The term ‘non-resident Indian’ has been defined in S. 115C-
1. an individual, being a citizen of India
2. A person of Indian origin, who is not a resident.
As Per Income Tax Act 1961 “Person of Indian origin” includes:
A person shall be deemed to be of Indian origin if he or either of his parents or any of his grandparents, was born in undivided India.
Mostly in case of Non-resident there are two incomes which we regularly come across, they are:
-Investment income and
-Long-term Capital gain
1. Investment income is the income which is derived from the investment on foreign exchange assets other than dividend income. Foreign exchange assets are those assets which are acquired /purchase in Convertible foreign exchange. This Investment income will be tax at the rate 20% as per S. 115E of Income tax Act, 1961.
Very important is that no deductions will be allowed under any of the provisions of the act against this investment income. Suppose if the assessee is having some other income apart from the income mentioned above, then investment income will be deducted from such income and deductions are allowed as per S. 115D of IT Act.
And the above investment income shall be liable to tax @ 20% as per S. 115E of IT Act.
If the assessee is assessable to income tax only for the above mentioned income and TDS is deducted against the income, then the assessee shall not require to file the return of income as per S. 115G of the act.
2. Long-term capital gains are the gains arising out of Capital assets being a foreign exchange asset which is not a short-term capital asset. No deductions shall be allowed on this income. Long-term capital gains will be taxed at 10% as per Income tax Act, 1961.
No deductions are allowed under any of the provisions of the act against this long term capital gain during the previous year and if the non-resident is having some other income apart from the above mentioned income, deductions will be allowed from such other income for the previous year as per S. 115D of the act.
The assessee is liable to pay the income tax @ 10% on the long term capital gain arising out of foreign exchange capital asset as per S. 115E of the act.
More specifically, if the non-resident utilize the long term capital gain by investing in specified assets or saving certificates as mentioned in IT Act, 1961 within the period of 6 months and the new asset value is equal to the net consideration of LTCG investment value, then the whole of the capital gain shall not be charged to income tax as per S. 115F.
If the cost of the new asset is less then net consideration as mentioned in the above point, then the difference will be the amount chargeable to income tax.
If the above mentioned income is only income of the non-resident and TDS deducted against the income, the assessee shall not require filing the return of income under IT Act as per S. 115G.

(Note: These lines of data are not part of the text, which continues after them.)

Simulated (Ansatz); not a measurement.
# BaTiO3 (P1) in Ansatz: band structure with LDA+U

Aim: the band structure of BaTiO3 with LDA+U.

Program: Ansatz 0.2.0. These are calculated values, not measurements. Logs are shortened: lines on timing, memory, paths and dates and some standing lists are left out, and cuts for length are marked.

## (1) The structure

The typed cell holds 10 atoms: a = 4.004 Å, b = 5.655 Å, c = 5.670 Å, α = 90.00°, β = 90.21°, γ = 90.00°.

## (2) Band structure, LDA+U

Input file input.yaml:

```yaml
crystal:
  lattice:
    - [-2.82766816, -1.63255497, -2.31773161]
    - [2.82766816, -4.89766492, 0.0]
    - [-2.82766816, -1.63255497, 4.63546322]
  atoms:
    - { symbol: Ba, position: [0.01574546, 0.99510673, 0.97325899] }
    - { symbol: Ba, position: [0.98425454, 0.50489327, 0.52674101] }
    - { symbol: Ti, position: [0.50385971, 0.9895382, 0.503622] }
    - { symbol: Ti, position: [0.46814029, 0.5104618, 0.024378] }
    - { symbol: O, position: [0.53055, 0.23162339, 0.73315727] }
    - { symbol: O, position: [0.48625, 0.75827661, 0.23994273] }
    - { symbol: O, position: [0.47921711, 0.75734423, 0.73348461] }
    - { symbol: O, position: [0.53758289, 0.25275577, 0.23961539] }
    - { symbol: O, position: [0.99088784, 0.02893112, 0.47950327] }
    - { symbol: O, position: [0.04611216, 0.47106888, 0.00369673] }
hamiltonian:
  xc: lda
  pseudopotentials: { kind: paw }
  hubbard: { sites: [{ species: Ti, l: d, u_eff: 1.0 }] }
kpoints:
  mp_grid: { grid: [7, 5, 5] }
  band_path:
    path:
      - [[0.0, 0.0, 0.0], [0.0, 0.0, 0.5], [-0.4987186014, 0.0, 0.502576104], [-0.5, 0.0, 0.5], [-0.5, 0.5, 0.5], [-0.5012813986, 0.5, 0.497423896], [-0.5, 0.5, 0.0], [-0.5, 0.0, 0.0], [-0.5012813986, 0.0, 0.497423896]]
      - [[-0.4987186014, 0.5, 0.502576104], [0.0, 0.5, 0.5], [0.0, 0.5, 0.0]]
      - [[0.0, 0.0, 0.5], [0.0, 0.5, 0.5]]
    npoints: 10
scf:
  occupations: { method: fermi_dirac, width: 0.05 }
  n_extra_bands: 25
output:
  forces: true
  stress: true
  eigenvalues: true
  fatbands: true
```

Apart from the above, the non-resident assessee becomes resident in India in respect of the total income of any subsequent year, if assessee wishes to continue to get the benefits under the provisions of IT Act for the investment income and LTCG arising out of the foreign exchange asset, then he/ she shall require to make a application in writing to AO and if he/ she does so, the provisions of the act will continue to apply until the transfer or conversion into money of such assets.
And, it is the sole consent of non-resident assessee after becomes a resident in India to not to continue with the provisions of IT Act for the above mentioned income. If assessee chooses to not to continue, then he/ she shall required to make a application in writing to AO and if he/ she does so, the provisions of the act will not apply not only to that AY and also for the subsequent AYs.
S. 115C, 115D, 115E & 115H of the IT Act, 1961—Non-resident—The income of the applicant arising from existing NRO deposits with SBI shall be taxed @ 20 per cent plus applicable surcharge and cess and after his return to India, the applicant can invoke the provisions of S. 115H until conversion of his NRO account into rupee account as per the extant RBI regulation/instruction and until conversion, income from NRO account shall be segregated from the income of the applicant and subjected to tax @ 20 per cent plus applicable surcharge and cess—Dr. Virindra Kumar Raina In re.
As Per Section 115C, of the Income Tax Act, 1961-
115C. In this Chapter, unless the context otherwise requires,—
(a) “convertible foreign exchange” means foreign exchange which is for the time being treated by the Reserve Bank of India as convertible foreign exchange for the purposes of [the Foreign Exchange Management Act, 1999 (42 of 1999)], and any rules made there under;
(b) “Foreign exchange asset” means any specified asset which the assessee has acquired or purchased with, or subscribed to in, convertible foreign exchange;
(c) “Investment income” means any income derived [other than dividends referred to in section 115-O] from a foreign exchange asset;
(d) “Long-term capital gains” means income chargeable under the head “Capital gains” relating to a capital asset, being a foreign exchange asset which is not a short-term capital asset;
(e) “Non-resident Indian” means an individual, being a citizen of India or a person of Indian origin who is not a “resident”.
Explanation.—A person shall be deemed to be of Indian origin if he, or either of his parents or any of his grand-parents, was born in undivided India;
(f) “Specified asset” means any of the following assets, namely:—
(i) shares in an Indian company;
(ii) Debentures issued by an Indian company which is not a private company as defined in the Companies Act, 1956 (1 of 1956);
(iii) deposits with an Indian company which is not a private company as defined in the Companies Act, 1956 (1 of 1956);
(iv) Any security of the Central Government as defined in clause (2) of section 2 of the Public Debt Act, 1944 (18 of 1944);
(v) Such other assets as the Central Government may specify in this behalf by notification in the Official Gazette.